This project will impact the training of graduate students and undergraduates (both within and separate from the requested REU supplement). This involvement will make it possible to broaden participation by underrepresented groups and the development of educational materials. The researchers will incorporate results of this work in courses, including Data Science, Web Search Engines, Data Journalism, and Semantic Web Topics.
Existing dataset search services are cumbersome, focusing on searching descriptions, not data, and cater to searchers looking within their own discipline. The project's goal is to develop a prototype dataset search engine incorporating new techniques for full-content indexing to enable searchers to find data across the web, regardless of domain. The investigators will combine principles and novel methods from information retrieval, databases, and data mining. The design and development of the prototype will also take a user-centric approach, involving professionals and practitioners in observational, interview and experimental studies to inform and guide this process.
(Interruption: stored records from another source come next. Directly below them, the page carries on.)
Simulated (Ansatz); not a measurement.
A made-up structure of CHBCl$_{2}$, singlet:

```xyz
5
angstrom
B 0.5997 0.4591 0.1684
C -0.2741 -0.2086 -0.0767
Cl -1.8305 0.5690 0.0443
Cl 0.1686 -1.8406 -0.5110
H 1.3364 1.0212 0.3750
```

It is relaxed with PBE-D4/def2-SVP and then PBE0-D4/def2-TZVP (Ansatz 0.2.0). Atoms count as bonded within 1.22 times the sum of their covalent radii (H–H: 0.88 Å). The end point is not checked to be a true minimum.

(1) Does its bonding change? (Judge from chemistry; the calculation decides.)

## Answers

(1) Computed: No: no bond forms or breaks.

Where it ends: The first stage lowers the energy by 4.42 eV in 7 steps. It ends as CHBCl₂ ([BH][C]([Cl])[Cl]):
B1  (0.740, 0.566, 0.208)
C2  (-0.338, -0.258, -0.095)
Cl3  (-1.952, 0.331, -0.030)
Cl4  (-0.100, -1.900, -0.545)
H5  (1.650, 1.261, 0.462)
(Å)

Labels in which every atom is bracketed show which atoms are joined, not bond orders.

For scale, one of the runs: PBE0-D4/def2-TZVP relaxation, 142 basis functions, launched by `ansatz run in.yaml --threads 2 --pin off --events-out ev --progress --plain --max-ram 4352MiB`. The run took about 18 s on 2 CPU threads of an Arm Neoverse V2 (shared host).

The outcomes of this work include: 1. The development of new principles, methods, and technologies for the construction of search indexes from hundreds of thousands of real-world public datasets: the researchers will create novel methods for a) full-content indexing and analysis, b) inferring additional metadata such as attribute names when the existing descriptors are lacking and, c) inferring additional descriptors that can be used to resolve schema and data heterogeneity. 2. The understanding of searchers' cognitive processes as they search for and consider use of datasets. A social cognitive model will be built to describe human-system interactions in dataset searches, and to predict the effectiveness of the system in various scenarios. 3. The development of novel interfaces to support the search, exploration, and presentation of datasets to such users. Through this process, the researchers will develop a set of instruments for evaluating the dataset search technology and interface from the user's perspective. Research results will be disseminated broadly by presenting and publishing at conferences and journals, sharing on the web, giving talks, and making developed software open source.